0
votes

(Test for students, please don't reply ;))

Hi all,

Im kinda new to R and I can't find a solution to my problem.
I have two columns in my dataframe: Sex and Age. I want to know the mean age of each sex.
And I want this answer to be a 2 by 2 table.

What i tried:
I can find the mean of both groups, but R adds them as a column to my dataframe.
Also, I know how to make a table with the outcome that I want, but that's ofcourse not with the orginal dataset.

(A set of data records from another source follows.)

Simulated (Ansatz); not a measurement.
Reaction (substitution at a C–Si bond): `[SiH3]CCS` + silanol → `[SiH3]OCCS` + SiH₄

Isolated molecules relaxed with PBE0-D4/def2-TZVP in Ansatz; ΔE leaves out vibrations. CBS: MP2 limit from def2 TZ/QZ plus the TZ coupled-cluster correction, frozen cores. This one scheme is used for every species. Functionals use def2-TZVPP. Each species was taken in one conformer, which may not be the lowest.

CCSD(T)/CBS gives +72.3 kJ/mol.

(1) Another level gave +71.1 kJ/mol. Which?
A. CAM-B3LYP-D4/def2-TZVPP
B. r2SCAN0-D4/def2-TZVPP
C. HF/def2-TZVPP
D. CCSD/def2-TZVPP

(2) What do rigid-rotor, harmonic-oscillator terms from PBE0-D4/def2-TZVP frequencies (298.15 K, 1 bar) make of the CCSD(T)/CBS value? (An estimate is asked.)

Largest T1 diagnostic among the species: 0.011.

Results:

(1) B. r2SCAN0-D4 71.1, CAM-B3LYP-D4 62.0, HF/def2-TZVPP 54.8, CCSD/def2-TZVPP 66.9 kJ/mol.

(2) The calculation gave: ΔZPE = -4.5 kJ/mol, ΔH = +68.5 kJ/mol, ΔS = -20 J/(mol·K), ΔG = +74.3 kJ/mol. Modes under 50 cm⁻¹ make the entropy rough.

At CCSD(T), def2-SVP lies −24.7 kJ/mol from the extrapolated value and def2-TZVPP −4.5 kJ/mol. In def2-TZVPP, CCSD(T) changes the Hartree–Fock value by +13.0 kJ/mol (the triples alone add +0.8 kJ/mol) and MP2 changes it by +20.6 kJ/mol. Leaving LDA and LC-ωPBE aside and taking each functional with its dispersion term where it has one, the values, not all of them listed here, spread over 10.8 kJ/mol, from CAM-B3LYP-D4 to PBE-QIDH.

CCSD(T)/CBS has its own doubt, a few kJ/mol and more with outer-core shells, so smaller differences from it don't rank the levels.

What I want is a table of 2x2:
Sex AVG_age
Male 21.2
Female 21.5

Here below my code:

library(dplyr)

set.seed(13)

Sex <- sample(c("Male","Female"), 100, replace=TRUE, prob = c(0.53, 0.47))
Age <- sample((18:25),100,replace=T)

# Output with extra column
df_sex_age <- data.frame(Sex,Age) %>% 
  group_by(Sex) %>% 
  mutate(Avg_Age = mean(Age))
View(df_sex_age)

# What I want
data.frame(Sex = c("Male", "Female"),
                       Avg_Age = c(21.2, 21.5))
1
Just replace mutate() with summarise(), i.e. ... %>% summarise(Avg_Age = mean(Age))Darren Tsai

1 Answers

2
votes

You want to replace mutate() with summarize(). You can also use summarise() as an alias. The mutate() function calculates new values and creates a new column to return a data.frame with the same number of rows as the original. The summarize() function aggregates data based on the grouping variables, and creates new summary columns. The resulting data.frame has only the number of rows as the unique combinations of grouping variables, and only the grouping columns plus the new aggregate columns.

data.frame(Sex, Age) %>%
  group_by(Sex) %>%
  summarize(Ave_age = mean(Age))
# A tibble: 2 x 2
  Sex    Ave_age
  <chr>    <dbl>
1 Female    21.3
2 Male      21.6